The Dim Mak offices in downtown Los Angeles feel thousands of miles away from the label’s original home; founder and electronic dance music star Steve Aoki started the outfit in his dorm room in nearby Santa Barbara. Double beds have been replaced by computer terminals and built-in dressers have been supplanted by a DJ setup, camera and green screen (Dim Mak live-streams mix shows on web platform Twitch on Fridays). And in the back is a recording studio — perhaps not much bigger than that original dorm room — where Aoki records and hosts other performers when he’s in Los Angeles.
Not that he’s seen it lately.
“It’s been a while,” he says, since he’s been back in Los Angeles. “Summertime is really spent [performing] in Europe, or Vegas. I haven’t been back there since the beginning of summer.”
In the new documentary “I’ll Sleep When I’m Dead,” Aoki’s work ethic shines through, as cameras follow him around the world, playing about 300 shows in a year. That boundless energy is how he went from playing hardcore music to spinning EDM in Ibiza, how he defined an entire era in LA nightlife (his Dim Mak parties were the places to be in LA for longer than most clubs even stay open) and how he’s gotten to the point, now, of celebrating 20 years of his label at major festivals around the world.
amNewYork caught up with Aoki in advance of his return to New York to headline the Dim Mak 20th Anniversary stage at this weekend’s Electric Zoo, to chat about the evolution of both his label and his music.

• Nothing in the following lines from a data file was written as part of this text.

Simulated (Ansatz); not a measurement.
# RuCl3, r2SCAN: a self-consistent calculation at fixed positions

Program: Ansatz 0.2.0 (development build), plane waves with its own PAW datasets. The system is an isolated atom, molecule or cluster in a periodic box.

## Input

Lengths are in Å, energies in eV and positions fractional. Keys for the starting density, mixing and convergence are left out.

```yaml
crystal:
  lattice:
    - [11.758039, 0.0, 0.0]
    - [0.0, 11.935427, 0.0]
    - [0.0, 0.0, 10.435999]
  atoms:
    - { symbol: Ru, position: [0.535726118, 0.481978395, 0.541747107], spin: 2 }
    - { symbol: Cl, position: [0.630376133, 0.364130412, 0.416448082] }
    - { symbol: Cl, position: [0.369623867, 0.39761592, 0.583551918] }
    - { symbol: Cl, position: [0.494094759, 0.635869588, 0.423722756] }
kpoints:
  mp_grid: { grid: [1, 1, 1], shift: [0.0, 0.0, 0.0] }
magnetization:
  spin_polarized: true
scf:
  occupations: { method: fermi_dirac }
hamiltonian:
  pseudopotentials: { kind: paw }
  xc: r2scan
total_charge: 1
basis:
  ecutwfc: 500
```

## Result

The releases that put Dim Mak on the map were from indie-rock bands — The Kills, Bloc Party, Pretty Girls Make Graves. When did the switch flip for you from indie to dance music?
It was incorporating the music that we were putting out with what I was doing in Los Angeles. And what I was doing there was throwing these Dim Mak events where bands would come and DJ. And it was a very similar format and structure to what I was doing in college, when bands would come and play in my living room. It was very much this kind of exclusive, SoHo House of indie culture in Los Angeles. So bands like Yeah Yeah Yeahs and Bloc Party and The Killers and The Shins and whomever else was touring would come DJ. So I was doing that consistently enough that a scene started to emerge and form between the indie sound and DJ culture. And that all stemmed from artists like LCD Soundsystem, and producers who were musicians but also had depth in electronic music.
For me, I took a stab at remixing one of my label’s bands, Bloc Party — I had the stems, I had the masters, so I just did it and then I delivered my remix to them. I said, “This is my very first remix I’ve ever done. I would love to release it on a 12”,” and I wanted to have Diplo remix the other side [of the record]. It was some of our first remixes on this 12”. So I asked: “Can you let two unknown guys do this?“ Once they gave me a go, I called Peaches to sing on it, to juice it up, and she rapped on the remix. And then I just got into bed with learning about electronic music with a friend of mine. And for two years we did maybe 40 remixes.
After 20 years, what has Dim Mak come to mean?
It’s an evolution. We care about the artists that we put out, the culture that we love, but we’re not striving to be the best, we’re not striving to be the coolest. I’ve seen this trend throughout all of these years of doing the label … you’re contemporaries of incredible visionaries and incredible brands that really help define cultures of sound. And then, it’s gone. An epoch of sound has been buried somehow, and there’s a new trend that arises. When that new trend arises, the labels that represented that old sound and culture are left in the rubble. But somehow we’ve been able to dodge the bullets that were meant to take us down. I think what’s important for me is to be fluid. … It’s important to trust your intuition and your gut and believe in change, in artists and take those dangerous steps forward. You have to rebuild the wheel, constantly — even more so now than in the past. … You have to have a team that can adjust quickly and represent tomorrow. That takes a clever group of people.
The documentary shows the lead-up to, and then the cancellation of, a big show at Madison Square Garden. Do you still want to play there?
It’s definitely one of those benchmark goals. It’s not on the horizon [at] the moment. It’s the kind of show that takes a year’s planning — you have to schedule it that far in advance, and everything has to make sense: the timing, it’s all got to line up. Right now it’s not on the books, but it’s a big deal. I’m not throwing it away.